By Rebecca Morin | [email protected]
There is a probably a video of Alisar Mohamed participating in her first mock caucus when she was in eighth grade, she said.
Since then, the 21-year-old has caucused almost every election.
A registered voter in Iowa, Mohamed doesn’t just identify as being an Iowan but also as an Egyptian-American, and most importantly, as being a Muslim.
“I personally believe the beauty of this county lies in diversity and thus it makes no sense for neither Christians nor Muslims to force their faith and beliefs on everyone else,” she said. “Faith is a beautiful thing, and I am proud of mine. However, it has no faith in American politics.”
Following the Nov. 13 terrorist attacks that ISIS claimed responsibility for in Paris, in which at least 129 people were killed, politicians across the nation have wanted President Obama to reconsider allowing Syrian refugees into the United States.
Obama proposed to allow 10,000 Syrian refugees to come to the U.S. during this fiscal year.
The conversation has found its way into the 2016 presidential election — with some candidates wanting to increase the number refugees coming to the U.S. while others want to restrict access to some refugees.
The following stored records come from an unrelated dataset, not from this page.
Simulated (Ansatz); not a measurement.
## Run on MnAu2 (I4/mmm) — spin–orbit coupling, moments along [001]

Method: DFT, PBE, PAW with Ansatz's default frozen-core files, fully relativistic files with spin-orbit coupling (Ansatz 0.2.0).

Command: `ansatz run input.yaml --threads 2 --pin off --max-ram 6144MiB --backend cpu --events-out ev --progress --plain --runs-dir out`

But some candidates have strayed away from talking about refugees to talking about religion — Muslims in particular — instead.
Republican presidential frontrunner Donald Trump has asserted, and not backed down, from his claim of seeing on TV Muslims in Jersey City, New Jersey, cheering the 9/11 terrorist attacks on the World Trade Center. No one else recalls that.
“I have a very good memory, I’ll tell you,” Trump said on Nov. 29 on a telephone interview on NBC’s Meet the Press. “I saw it somewhere on television many years ago. And I never forgot it.”
In addition, he said he would implement a database system tracking Muslims in the United States.
Though Republican presidential candidate Jeb Bush has called Trump’s statement “just wrong,” Bush has also made a religious distinction in regards to Syrian refugees.
The former Florida governor said Christian refugees should have priority over Muslim refugees. Texas Sen. Ted Cruz, who is also vying for the Republican presidential nomination, agreed with Bush.
“They’ll be either executed or imprisoned, either by Assad or by ISIS,” Bush said on CNN’s State of the Union on Nov. 15. “We should focus our efforts as it relates to the refugees for the Christians that are being slaughtered.”
Gada Al Herz, 19, said she the candidates who have made such remarks about Muslims would not have gotten her vote in first place.
“It wasn’t a surprise to hear some of the things they said, but it was slightly surprising the high degree of unmasked bigotry in what they said, especially Donald Trump,” she said.
As of 2010 — the latest research available, 0.9 percent, or 2.7 million, of the U.S. population are Muslim, according to Pew Research. That number is expected to rise to 8.09 million by 2050.
Justin Holmes, an assistant professor of political science at the University of Northern Iowa, said following 9/11, then-President George W. Bush was careful to not say that the United States was at war with Islam, but at war with Al Qaeda.
“That kind of rhetoric is largely gone on the Republican side,” he said. “A lot of it is tremendously hostile to Muslims in general. It’s not a clearheaded, rational discussion of foreign policy.”
Mohamed — who said she considers herself a liberal — said many Muslims have conservative views and align with the view of Republican candidates, but that they also take into consideration how Islam is discussed by the candidates.
She added there is a sort of “internal struggle” for Muslims who want to vote Republican but also have to deal with anti-Islam sentiments.
According to a report released in 2012 by the Council on American-Islamic Relations, 55 percent of American Muslim voters said they identify as moderate, with 26 percent as liberal, and 16 percent as conservative.
With 500 American Muslim voters surveyed, there is a margin of error of plus or minus 5 percentage points.
Al Herz, who is a student at the University of Iowa, said she does not identify as either Democrat or Republican but has leaned left on the political spectrum.
Though she has not participated in the caucus in the past, Al Herz said she is planning to do so this year.
“Muslim voters are like any other American voters,” she said. “They care about how sound the policies and ideas the candidates present are, and how they plan to run the country.
“I think that to win the Muslim vote, candidates need to take their run for presidency seriouslyand speak in a way that shows that they’ve taken the time to think through their ideas.”